Mumbai: Indian mobile phone companies controlled by billionaire investors are preparing to add to their $30 billion debt load as the government sells $7 billion in wireless licences in three months.
Sunil Mittal’s Bharti Airtel, Anil Ambani’s Reliance Communications and other operators may find banks reluctant to lend as economic growth slows, according to Vineet Gupta, Singapore-based analyst at Moody’s Investors Service. The yield on Tata Teleservices’s 13-year bonds climbed 30 basis points this quarter to 288 basis points more than similar-maturity government debt. The similar spread for Vodafone Group debt is 145 basis points.
Lenders are approaching a regulatory limit on credit to phone operators and the Indian Supreme Court’s decision this year to scrap 122 previous permits put $2 billion of existing loans at risk, Moody’s estimates. Finance Minister Pranab Mukherjee is counting on India’s first airwaves auction since 2010 to help narrow Asia’s widest budget deficit.
Liabilities surged at companies including Bharti, India’s largest mobile operator, and Reliance Communications as they paid a total of more than 1 trillion rupees ($18 billion) in 2010 for third-generation phone and wireless broadband permits. Spokesmen at Bharti, Reliance, Idea Cellular and Vodafone declined to comment.
Fund scarcity, the highest interest rates among major Asian economies and the regulator’s recommendation to increase licence fees 11-fold will prevent some operators from bidding, according to Rajan Mathews, director-general for the New Delhi-based Cellular Operators Association of India, an industry lobby.

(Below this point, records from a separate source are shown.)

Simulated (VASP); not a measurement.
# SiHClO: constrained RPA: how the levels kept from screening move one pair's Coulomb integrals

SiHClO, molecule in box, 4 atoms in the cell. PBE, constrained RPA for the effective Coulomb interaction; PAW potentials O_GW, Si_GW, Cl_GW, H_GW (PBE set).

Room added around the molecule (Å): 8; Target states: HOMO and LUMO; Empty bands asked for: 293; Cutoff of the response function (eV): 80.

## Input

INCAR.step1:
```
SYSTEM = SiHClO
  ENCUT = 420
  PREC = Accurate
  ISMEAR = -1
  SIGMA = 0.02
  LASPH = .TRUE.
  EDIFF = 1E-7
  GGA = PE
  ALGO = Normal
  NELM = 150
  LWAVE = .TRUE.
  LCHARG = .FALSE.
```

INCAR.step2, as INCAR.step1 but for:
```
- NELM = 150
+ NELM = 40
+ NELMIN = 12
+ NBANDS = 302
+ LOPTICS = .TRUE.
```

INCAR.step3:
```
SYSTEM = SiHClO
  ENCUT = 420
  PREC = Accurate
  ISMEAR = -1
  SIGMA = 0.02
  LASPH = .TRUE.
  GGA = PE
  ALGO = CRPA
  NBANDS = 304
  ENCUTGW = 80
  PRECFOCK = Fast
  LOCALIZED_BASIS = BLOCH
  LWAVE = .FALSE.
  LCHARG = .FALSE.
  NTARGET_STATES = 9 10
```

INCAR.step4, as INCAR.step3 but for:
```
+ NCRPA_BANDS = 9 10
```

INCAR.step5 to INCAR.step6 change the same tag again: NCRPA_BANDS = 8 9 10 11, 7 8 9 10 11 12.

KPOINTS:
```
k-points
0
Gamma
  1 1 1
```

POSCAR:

In February, India’s top court scrapped licences including those held by Bahrain Telecommunications, the UAE’s Emirates Telecommunications Corporation, Norway’s Telenor ASA and Russia’s AFK Sistema, and ordered a fresh auction of airwaves. Two months later, the Telecom Regulatory Authority of India set a reserve price of 181 billion rupees for a fresh permit spanning the country, compared with 16.6 billion rupees for similar licences sold in 2008.
Vodafone, Idea and Bharti are among companies that helped build the world’s second-biggest mobile-phone market after India opened up the industry in the 1990s. Subscribers have grown 158 times to 919 million since 2001, and competition means users enjoy some of the world’s cheapest calls.
Banks must take their own decisions on responding to any demand for new funding from phone companies and the government won’t give them any guidance on the matter, D.K. Mittal, banking secretary at the finance ministry, said in New Delhi on June 7.
“Our decisions to lend to each of the telecommunication companies in the past have been based on several factors including the credit rating of the company and viability of the business,” Pratip Chaudhuri, chairman of Mumbai-based State Bank of India, the nation’s largest lender, said on June 8. “We don’t change that on a day-to-day basis and will stick to it.”
Local borrowing costs have increased since the last auction of phone permits two years ago, as the central bank raised interest rates by 375 basis points over 2010 and 2011 to curb inflation. Reserve Bank of India Governor Duvvuri Subbarao cut the repurchase rate in April by 50 basis points, or 0.5 percentage point, to 8 per cent in the first reduction since 2009.
“If phone companies go the debt route to raise funds for spectrum, they’ll be further leveraging, which will have negative implications,” Nitin Soni, Singapore-based associate director at Fitch Ratings, said in an interview on June 8. “The operators’ balance sheets are already so overstretched. We have a BBB- with a negative outlook for Bharti. If they pay a lot of money for spectrum, it could lead to negative action.”
Benchmark five-year bond yields for AAA rated companies in India are at 9.38 per cent, compared with 4.08 per cent in China and 3.70 per cent in South Korea, according to data compiled by Bloomberg. Tata Teleservices’s 2025 security last traded at the end of May at 11.26 per cent, according to prices from the Fixed Income Money Market Association of India.